White commercial farmers are prepared to donate land to government to aid in its land reform programme.
And Finance Minister Tito Mboweni is not being taken seriously when he articulates his views on social media platforms.
Both statements were made by Deputy President David Mabuza during a question and answer session in parliament yesterday.
Mabuza insisted the land reform programme posed no threat to the economic sector.
“We are not talking about land that is, in the main, privately owned. We are talking about a programme that seeks to restore land to those people who were dispossessed.”
Mabuza said the land was owned by different people, some of which was in the hands of different spheres of government, some in the hands of commercial white farmers.
“These farmers came forward and said they are prepared to donate land. That is a positive move to ensure we can manage this land reform successfully because there is willingness to those people who have land,” said Mabuza. “We have got land, as we speak. As government, we are preparing ourself to redistribute land.”
The deputy president said government was busy “verifying” the land and what it was being used for.
Democratic Alliance shadow minister of agriculture, forestry and fisheries Annette Steyn noted there were 4,200 farms already in government hands and asked Mabuza when they would be put into production.
Mabuza replied verification would be completed by the end of April, when a model would be put in place to redistribute the land according to certain criteria, especially “to those people who are hungry” to utilise the land efficiently.

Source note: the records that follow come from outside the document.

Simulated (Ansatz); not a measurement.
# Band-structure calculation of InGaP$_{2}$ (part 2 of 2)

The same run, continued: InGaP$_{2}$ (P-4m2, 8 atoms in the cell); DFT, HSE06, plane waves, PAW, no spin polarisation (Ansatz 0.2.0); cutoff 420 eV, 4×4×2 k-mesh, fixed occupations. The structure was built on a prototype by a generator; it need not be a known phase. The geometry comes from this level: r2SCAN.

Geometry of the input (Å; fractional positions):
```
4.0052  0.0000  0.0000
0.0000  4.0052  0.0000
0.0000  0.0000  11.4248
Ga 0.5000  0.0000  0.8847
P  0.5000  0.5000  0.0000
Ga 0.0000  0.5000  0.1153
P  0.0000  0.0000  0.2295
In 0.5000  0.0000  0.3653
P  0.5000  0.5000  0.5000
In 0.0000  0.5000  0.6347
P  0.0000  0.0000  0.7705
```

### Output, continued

“This is a process of making land available to those who were deprived,” said Mabuza. “That, of course, must unleash the potential that was not there before because more people are going to own land and more people are going to join the sector.”
“We still believe this land reform process won’t negatively affect our growth, especially in this sector.”
The Institute for Poverty, Land and Agrarian Studies has previously said land redistribution must lead to changes in patterns of land ownership, in relation to race, class and gender, which fundamentally alter the unequal and disempowering structures of the past.
Professors Ruth Hall and Ben Cousins wrote: “Second, land redistribution must also transform patterns of land use and agricultural production so that land reform contributes in significant ways to eradicating poverty and uprooting the dire levels of inequality we live with.
“Third, this means we need to find ways – as government, civil society and the private sector – of offering practical support to land reform beneficiaries so that, following the transfer of land, they can get access to adequate water, extension services and markets.
“Fourth, those receiving land must hold their land rights in a secure manner, either in the form of freehold title, long-term leases that are responsibly administered, or collectively owned land.”
Mabuza also took aim at Mboweni, who isn’t known for shying away from controversy: his disagreement with “the phasing out of Afrikaans as one of the mediums of teaching at the University of Pretoria” and that “some” state-owned enterprises were not required being just two of his more provocative statements.
A jocular Mabuza said: “I don’t really take the minister of finance seriously when he is making comments.
“These are his own comments if he is saying ‘in my view’ – we’ll take the minister serious when he is articulating government positions but when he is talking about his views, when he is tweeting, that is his own … I’m not going to entertain a tweet by the minister.”
Then, doubling down on his statement: “I’m not. I’m serious. I’m not going to take that seriously, it’s not a government position.”
In response, the Inkatha Freedom Party’s Narend Singh said it was the first time he had heard a deputy president not agreeing with his own finance minister.